I was torn.
The part of me that loves nature, pursues independence, and thrives on fresh air and country road driving didn’t want to go back to Jakarta. My family wasn’t in Jakarta. My books weren’t in Jakarta. My childhood wasn’t in Jakarta.
And then, the other half of me… well, every moment I was at home, I felt more and more distanced from my expat existance in Indonesia. Regardless, I cognitively knew there were things that I loved about Indonesia. My co-workers, my students, my apartment and it’s view of the city.
I think about the idea of home a lot. I know that it is normal to think about home and to feel displaced for a while, but I think that I may ruminate over the idea more than normal. My home, tucked away in between green pastures and a soybean field, set just in front of the woods… when people say home, that’s what I picture. It’s an image loaded with emotion, fueled by nostalgia and the fear of loss. It was harder to leave this year than last.
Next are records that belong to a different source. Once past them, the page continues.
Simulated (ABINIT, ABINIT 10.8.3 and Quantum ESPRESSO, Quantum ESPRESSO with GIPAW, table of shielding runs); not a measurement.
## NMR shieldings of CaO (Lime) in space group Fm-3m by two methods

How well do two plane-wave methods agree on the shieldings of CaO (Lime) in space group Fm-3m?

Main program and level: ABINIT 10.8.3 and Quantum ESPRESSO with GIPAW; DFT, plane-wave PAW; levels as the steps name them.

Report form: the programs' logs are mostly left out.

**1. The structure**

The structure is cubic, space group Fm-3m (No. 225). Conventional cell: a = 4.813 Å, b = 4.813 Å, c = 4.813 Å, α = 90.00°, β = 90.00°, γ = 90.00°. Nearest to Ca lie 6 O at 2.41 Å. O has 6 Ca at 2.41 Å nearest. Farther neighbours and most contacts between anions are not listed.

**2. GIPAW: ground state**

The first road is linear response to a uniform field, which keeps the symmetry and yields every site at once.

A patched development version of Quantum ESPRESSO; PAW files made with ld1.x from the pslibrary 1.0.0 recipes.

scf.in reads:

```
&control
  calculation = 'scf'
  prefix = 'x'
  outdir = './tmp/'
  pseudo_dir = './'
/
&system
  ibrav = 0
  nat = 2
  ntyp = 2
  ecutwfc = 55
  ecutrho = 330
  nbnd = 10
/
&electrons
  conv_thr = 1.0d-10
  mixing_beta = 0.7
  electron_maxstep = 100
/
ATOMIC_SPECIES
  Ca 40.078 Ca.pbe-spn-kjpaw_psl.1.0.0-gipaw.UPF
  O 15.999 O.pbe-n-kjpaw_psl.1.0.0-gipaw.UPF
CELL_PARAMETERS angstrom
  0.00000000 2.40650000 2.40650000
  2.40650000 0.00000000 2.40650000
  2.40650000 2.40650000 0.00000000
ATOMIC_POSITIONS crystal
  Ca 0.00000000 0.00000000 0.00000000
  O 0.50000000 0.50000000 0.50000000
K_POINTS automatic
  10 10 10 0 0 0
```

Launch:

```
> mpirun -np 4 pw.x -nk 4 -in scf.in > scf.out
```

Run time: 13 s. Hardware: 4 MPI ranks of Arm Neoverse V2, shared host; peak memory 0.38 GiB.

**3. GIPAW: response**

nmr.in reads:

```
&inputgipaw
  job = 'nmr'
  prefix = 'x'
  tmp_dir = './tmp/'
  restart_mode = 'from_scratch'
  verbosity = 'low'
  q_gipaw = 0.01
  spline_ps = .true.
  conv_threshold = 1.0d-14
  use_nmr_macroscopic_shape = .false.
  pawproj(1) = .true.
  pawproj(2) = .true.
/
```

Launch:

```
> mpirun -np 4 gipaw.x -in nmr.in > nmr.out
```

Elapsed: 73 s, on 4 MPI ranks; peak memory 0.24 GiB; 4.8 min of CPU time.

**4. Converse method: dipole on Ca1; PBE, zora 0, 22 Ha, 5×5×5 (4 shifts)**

As Teresa and I descended into Jakarta, it was sunset. As we sliced through the layers of clouds, I watched the sun touch the tops of the clouds and then fade into the haze that marks the smog blanketing of my dirty city that is also, somehow, my home.
At the airport, I knew where the taxi stand was: does that make Jakarta my home?
I told the taxi driver where I wanted to go using bahasa Indonesia: does that make Jakarta my home?
Janna was in the lobby when I arrived and gave me a hug. She helped me wheel my bags into my apartment, and as I turned on lights and aircon units, I felt a sense of ease.
There was no food in my fridge, but I knew where to buy all of the things I needed: does that make Jakarta my home?
The barista knew my name, and asked me how my summer was in America: does that make Jakarta my home?
My new classroom isn’t set up, but Kendal and Tyler stopped by and danced in the empty space of the floor. Joel came in and we talked about America. Madi and I sat around the only table set up in my classroom, and planned for this year’s Grade 9 English class with the newest addition to our department. Do these experiences make Jakarta my home?
There are a lot of ways to make a place feel “homey” and to create warmth and familiarity in a space that is new. However, that is not what makes a place a home. There is no formula, no boxes to check in the creation, and no way to force its occurence.
Jakarta is my home. Like a lot of things in this life, it is temporary: a small, transient piece of the Where-Is-Home puzzle that will continue to be pieced together for the rest of my life.
So right now, home is twelve stories up, around the corner and to the right.